Command Line Arguments
The WFA uses the argparse library to automatically add compiler options to any script that calls the WFA.WSE_Interface.WSE_Interface.make_WSE method. This feature enables rapid development, supports debugging, and compiling larges scale executables for hardware runs with just a few keystrokes.
Just add -h behind any python script with the make_WSE method called in it to get a help menu. It is possible to add domain specific command line arguments to a program with the get_cmd_line_parser and get_available_cmd_args methods as seen in the above examples. Use the WSE_Interface.str_to_bool method in as the input to the type keyword argument in the parser.add_argument method for boolean inputs.

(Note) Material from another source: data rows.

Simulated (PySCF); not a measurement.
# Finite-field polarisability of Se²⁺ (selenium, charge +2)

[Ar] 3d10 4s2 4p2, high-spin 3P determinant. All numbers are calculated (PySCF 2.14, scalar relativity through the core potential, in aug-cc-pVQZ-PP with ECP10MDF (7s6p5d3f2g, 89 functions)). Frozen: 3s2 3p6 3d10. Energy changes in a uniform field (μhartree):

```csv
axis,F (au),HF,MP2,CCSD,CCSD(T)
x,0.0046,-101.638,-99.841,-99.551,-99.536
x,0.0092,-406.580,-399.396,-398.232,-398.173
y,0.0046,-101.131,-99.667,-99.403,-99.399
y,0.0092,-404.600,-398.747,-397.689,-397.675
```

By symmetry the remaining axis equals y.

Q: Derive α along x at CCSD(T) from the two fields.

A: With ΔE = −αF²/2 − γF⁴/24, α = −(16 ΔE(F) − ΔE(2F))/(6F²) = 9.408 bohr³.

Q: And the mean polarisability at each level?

The -h option will produce an output similar to:
usage: test_center_add.py [-h] [-dl DEBUG_LEVEL] [-lp LAUNCH_PORTRAIT]
[-mg MAKE_GOAL] [-vr VERIFY_RESULT]
[-ptv PRINT_TILE_VERIFICATION]
[-hin HARDWARE_IMAGE_NAME]
[-ast ANALYZE_SIMULATOR_TIMESTAMPS]
[-hon HARDWARE_OUTPUT_NAME] [-to TIMEOUT]
[-att ADD_TASK_TAGS] [-ts32 TIME_STAMPS_32BIT]
[-ts16 TIME_STAMPS_16BIT] [-tsm TIME_STAMP_MODULO]
[-ppc POWER_PERFORMANCE_COUNTER]
[-dml DISPLAY_MAKE_LOG] [-x X] [-y Y] [-z Z]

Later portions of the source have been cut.